|Clean Technica: Tesla "Competitors Like Deer In The Headlights"|
Since it's the holiday season, I am dragged by my better half to two back-to-back parties.
Invariably, two things will happen without fail: 1) someone will ask me what I do; 2) I'll tell them. It's better to keep it simple: "I make the chips that go in your I-phone" or something like that. I usually get excited and go into way too much detail. It reminds me of the blank stares I got in the Air Force (of all places) when one of my fellow officers asked me about physics. If they're honest, they'll say something to the effect of "I don't understand a thing you just said" and laugh nervously, finding other conversations to their suit, or as I learned in the AF, I'll change the subject to sports.
Unfortunately in the instant, I have no idea when what I've answered is at all political.
In an off comment due to the cold weather (18 degrees at the time), someone quipped about "wanting global warming."

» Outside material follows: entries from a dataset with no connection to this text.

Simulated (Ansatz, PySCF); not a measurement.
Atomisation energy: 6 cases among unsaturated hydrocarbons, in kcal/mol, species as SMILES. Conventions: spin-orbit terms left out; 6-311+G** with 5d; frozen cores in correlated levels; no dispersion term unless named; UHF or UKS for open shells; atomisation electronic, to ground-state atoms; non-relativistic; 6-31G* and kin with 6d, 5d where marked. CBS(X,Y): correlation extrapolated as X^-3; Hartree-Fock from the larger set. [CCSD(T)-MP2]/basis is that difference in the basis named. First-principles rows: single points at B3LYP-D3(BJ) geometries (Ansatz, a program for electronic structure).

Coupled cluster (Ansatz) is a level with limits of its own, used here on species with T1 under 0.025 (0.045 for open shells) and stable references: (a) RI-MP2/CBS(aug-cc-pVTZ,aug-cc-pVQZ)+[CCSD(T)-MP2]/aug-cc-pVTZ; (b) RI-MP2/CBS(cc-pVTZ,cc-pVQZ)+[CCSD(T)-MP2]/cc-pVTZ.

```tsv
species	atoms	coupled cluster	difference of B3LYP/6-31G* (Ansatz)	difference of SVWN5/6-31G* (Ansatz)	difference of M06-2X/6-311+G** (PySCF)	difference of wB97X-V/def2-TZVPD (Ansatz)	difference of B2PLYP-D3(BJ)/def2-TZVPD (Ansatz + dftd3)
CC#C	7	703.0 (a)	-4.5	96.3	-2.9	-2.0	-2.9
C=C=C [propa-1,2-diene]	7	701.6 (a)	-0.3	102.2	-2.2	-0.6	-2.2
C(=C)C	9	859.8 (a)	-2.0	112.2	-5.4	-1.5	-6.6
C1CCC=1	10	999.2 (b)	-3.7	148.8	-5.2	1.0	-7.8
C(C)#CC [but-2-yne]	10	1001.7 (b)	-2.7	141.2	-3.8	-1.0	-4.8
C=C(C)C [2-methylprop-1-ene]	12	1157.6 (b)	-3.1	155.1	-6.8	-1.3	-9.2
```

I commented that the physics is a little more complicated than that, and proceeded to explain it in a cursory fashion. I mentioned the surface area of the Arctic pole reflecting heat and light into space. I didn't go in much detail about the massive amount of peer reviewed research, and made what I thought was a humorous joke: "when we're the Sahara desert, we're (humans) kinda screwed."
Science despite its claim to dispassionate aloof distance is political, but it shouldn't necessarily be so. Belief and "purity" have become the zeitgeist; decades of conspiracy theory and the de-legitimization of expertise at all levels has affected our relationship with traditional forms of reliable information and what used to be called "truth, the whole truth and nothing BUT the truth."
It saddens me that in order to be civil, we must "tip-toe" and be sensitive to another's view.
But...what if your understanding is wrong? Should we allow incorrect understanding to fester until it becomes a belief system, usually impenetrable by quaint things like "facts"?
The world is a lot more complicated, and it's imperative that we as a species get a little more acumen in the massive technology that surrounds us.
"We live in a society exquisitely dependent on science and technology, in which hardly anyone knows anything about science and technology." Carl Sagan
The societal equivalent of choosing ignorance over information is illustrated above; the headlights being a future we're not prepared for, despite its inexorable coming.